Supreme Court considers wide-ranging changes aimed at streamlining civil cases
‘Continuances are going to be very difficult to get in this new world’
The Supreme Court is about to weigh a Judicial Management Council proposal that would bring sweeping changes to Florida’s civil trial system, the chair of a JMC workgroup told the Board of Governors.
Addressing the board at a December 3 meeting, Second District Court of Appeal Chief Judge Robert Morris said the proposal is designed to bring greater efficiencies to a civil system that is struggling to resolve 2 million cases.
“Just about every state and every jurisdiction has made an effort to manage this — the federal system did it decades ago,” Judge Morris said. “We need to do something about this and it’s our time to try and work on it.”
Judge Morris warned that lawyers and judges could find the proposed changes challenging to implement, at least at first.
“People don’t like change,” he said. “This is a major paradigm shift.”
One board member called the proposal “seismic.”
“The word that comes to mind is sobering,” President Mike Tanner said.
The proposed changes are contained in a 184-page report by the Workgroup on Improved Resolution of Civil Cases that Judge Morris chairs. The report is expected to reach justices within days.
But whatever the court decides, justices are expected to schedule a lengthy comment period before any changes are implemented, Judge Morris said.
He urged board members to study the report carefully and notify their constituents to do the same — and to begin preparing comments.
“In order to get buy in by our whole community, we’ve got to educate people,” Judge Morris said. “We’ve got to get serious about that,”
President-elect Gary Lesser pressed for a timeline. Judge Morris said it’s too early to predict, but he said justices are determined to act.
“I think we’re 18 months away,” Judge Morris said.
The Supreme Court appointed the workgroup October 31, 2019, and ordered it to, among other things, focus on a long-range strategic goal to “ensure the fair and timely resolution of all cases through effective management” and to “Utilize caseload and other workload information to manage resources and promote accountability.”
The nine-member panel includes a former justice, trial and appellate judges, a chief county judge, a civil practitioner, and a former Florida Bar president.
The workgroup was directed to study the civil case management recommendations endorsed in 2016 by the Conference of Chief Justices and the Conference of State Court Administrators and “the outcomes of pilot projects or other initiatives that have implemented these recommendations in this and other states.”
Justice Carlos Muñiz urged the workgroup at its inception not to merely copy the federal system or other states, but to make Florida “the envy of the nation,” Judge Morris said.
“That’s their expectation,” Judge Morris said. “I don’t know if we’ve delivered that, but that has been our effort and it has taken a lot of effort and energy.”
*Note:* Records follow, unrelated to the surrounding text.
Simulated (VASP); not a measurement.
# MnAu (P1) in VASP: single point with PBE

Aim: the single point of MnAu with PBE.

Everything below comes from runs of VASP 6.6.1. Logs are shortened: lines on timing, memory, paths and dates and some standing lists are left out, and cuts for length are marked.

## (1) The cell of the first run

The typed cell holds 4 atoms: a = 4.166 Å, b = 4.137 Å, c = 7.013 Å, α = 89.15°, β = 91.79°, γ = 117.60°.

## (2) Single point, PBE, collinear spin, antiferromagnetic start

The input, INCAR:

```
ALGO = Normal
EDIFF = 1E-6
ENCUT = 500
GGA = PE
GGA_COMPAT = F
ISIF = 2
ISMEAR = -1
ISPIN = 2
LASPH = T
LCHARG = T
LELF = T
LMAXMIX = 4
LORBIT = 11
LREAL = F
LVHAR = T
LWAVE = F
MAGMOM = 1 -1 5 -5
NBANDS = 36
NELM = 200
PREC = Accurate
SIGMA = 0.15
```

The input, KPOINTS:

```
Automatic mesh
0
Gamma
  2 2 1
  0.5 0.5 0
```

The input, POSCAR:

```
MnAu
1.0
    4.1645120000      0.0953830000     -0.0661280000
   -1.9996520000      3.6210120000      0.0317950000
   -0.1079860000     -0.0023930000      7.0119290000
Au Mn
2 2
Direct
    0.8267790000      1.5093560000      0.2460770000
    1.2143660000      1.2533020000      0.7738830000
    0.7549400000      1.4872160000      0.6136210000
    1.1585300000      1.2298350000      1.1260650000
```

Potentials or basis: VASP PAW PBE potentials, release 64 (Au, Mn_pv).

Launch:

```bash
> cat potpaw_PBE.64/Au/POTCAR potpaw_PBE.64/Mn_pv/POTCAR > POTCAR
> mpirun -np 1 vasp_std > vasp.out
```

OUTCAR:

The proposal is based on a differentiated case management system that would require judges to divide cases into “streamlined,” “complex,” or “general,” categories, Judge Morris said.
Lawyers would be required to confer at the beginning of a case and craft a case management order that would set a trial date and deadlines for completing such tasks as discovery, dispositive motions, and depositions.
“The idea is that while there will still be pre-trial conferences at the discretion of a judge, they’re just not going to be as important as they once were because this case management order will set out the game plan early on,” Judge Morris said.
Deadlines will be strict, Judge Morris said.
“Continuances are going to be very difficult to get in this new world,” Judge Morris said. “A trial continuance is going to be extremely difficult to get.”
Judges would have to confer with one another when lawyers have conflicting trial dates, Judge Morris said.
Lawyers and judges will find something not to like, Judge Morris warned.
“The pain will be shared in this transition process,” Judge Morris said. “It’s not just going to be the Bar that is sharing the pain, the judges will be also.”
The timeframe for failing to prosecute a civil case could fall from 10 months to six months, Judge Morris said. Lawyers could see a new rule establishing standards of conduct for depositions.
Lawyers could face “extremely toothy sanctions” for violating discovery rules that would include mandatory award of attorney fees and dismissal of a case, Judge Morris said.
Judges would be required to render decisions within 60 days and be held publicly accountable for routine failure to meet the deadline, Judge Morris said.
“And if they don’t rule on it in a timely way, they must self-report to the chief judge,” Judge Morris said. “You may well say, ‘Well, that’s great,’ but that’s a JQC (Judicial Qualifications Commission) violation if they don’t.”
Board member Michael Orr said he can get a hearing scheduled within 30 days in some counties but waits for months in others. It would be “impossible” for judges who are managing 1,500 to 1,600 cases to meet the new requirements, Orr said.
“I’ve spoken to judges who can’t get their orders out because their workload is so substantial,” Orr said. “My question is, was there a discussion from the standpoint of determining the workload that is used for the courts,” when asking lawmakers to fund new judicial positions?
Judge Morris responded that workload determination is the “key judicial question of the moment.”
“But it’s the chicken or the egg syndrome, right?” Judge Morris said. “Are you going to fix the system and push people to the breaking point so the Legislature will change the dynamics?”
Tanner asked if the workgroup considered the frustration many lawyers face when trying to schedule expert witnesses.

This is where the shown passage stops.